Mentorship in the Age of Instant-ity

Quite a few years ago, I had a conversation with a colleague about mentorship.  She mentioned that she didn’t mind being a mentor but found it exhausting and often not worth her time.  Then, I was younger, looking for guidance and surprised by her thoughts.  Now, I understand her meaning.  Let me explain.

I believe information should be free and that knowledge is power.  Currently, we are in the age of “instant-ity”; you can get most information you need pretty easily from the convenience of your cellphone, laptop or even television.  Thus it appears that information is, for the most part, free and that you can wield power over your own existence through the knowledge you’ve obtained via this information.  But this is where the problem lies, and ultimately the disconnect between generations lately.

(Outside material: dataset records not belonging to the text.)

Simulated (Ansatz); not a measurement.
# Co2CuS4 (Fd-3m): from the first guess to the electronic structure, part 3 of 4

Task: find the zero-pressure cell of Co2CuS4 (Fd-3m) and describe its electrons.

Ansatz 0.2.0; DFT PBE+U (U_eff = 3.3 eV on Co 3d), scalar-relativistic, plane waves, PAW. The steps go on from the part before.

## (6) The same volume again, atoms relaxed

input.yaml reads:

There is a lot of information sharing, but very little knowledge gathering.  Or, to put it in simpler terms, there are lots of clear highways but people are still not getting to their desired destination.  To put it into even more context, think about this: we have numerous ways to contact people (email, text, Facebook, Twitter, whatever) and yet we still have problems connecting.  It’s not the medium, it’s the message.  The information is out there, and it always has been, but folks are not reading the message.

Because it is so easy to get the information, there is a perception that then the next step is just as simple.  The truth is, it isn’t.  So when my colleague said that mentorship was a waste of her time, it wasn’t that she did not want to be helpful.  She wanted to be helpful, but to people who wanted to be helped.  She wanted to assist someone who had done her due diligence and research.  Not someone who felt entitled to her assistance.  Someone who believed that emailing a stranger to ask them an in-depth question (instead of first looking it up and exhausting all other resources) was enough.

Interestingly enough, when I was younger, I didn’t really understand this.  In truth, I think it is because I didn’t really have much to offer and so no one ever approached me in that manner.  (And perhaps partly because of the work ethic instilled in me by my upbringing, but that’s a story for another day.)  Quite a few years later, this exact scenario has played out in front of me.  I’ve been asked questions that have enraged me, mostly because I spent X number of hours looking up the possible solutions and even then, my solutions are just that: possible solutions.

Lord knows I don’t have all the answers.  Nobody has all the answers.  If you try to Google something really obscure, you’ll find that even Google doesn’t have all the answers.  But you need to get to that point in order to really obtain some knowledge.  And honestly, you’ll gain a great sense of pride, along with many, many peers (many of whom may eventually become your mentors) when you fully understand that there is no easy answer.  Unfortunately, there are no substitutes for smarts and a bit of elbow grease.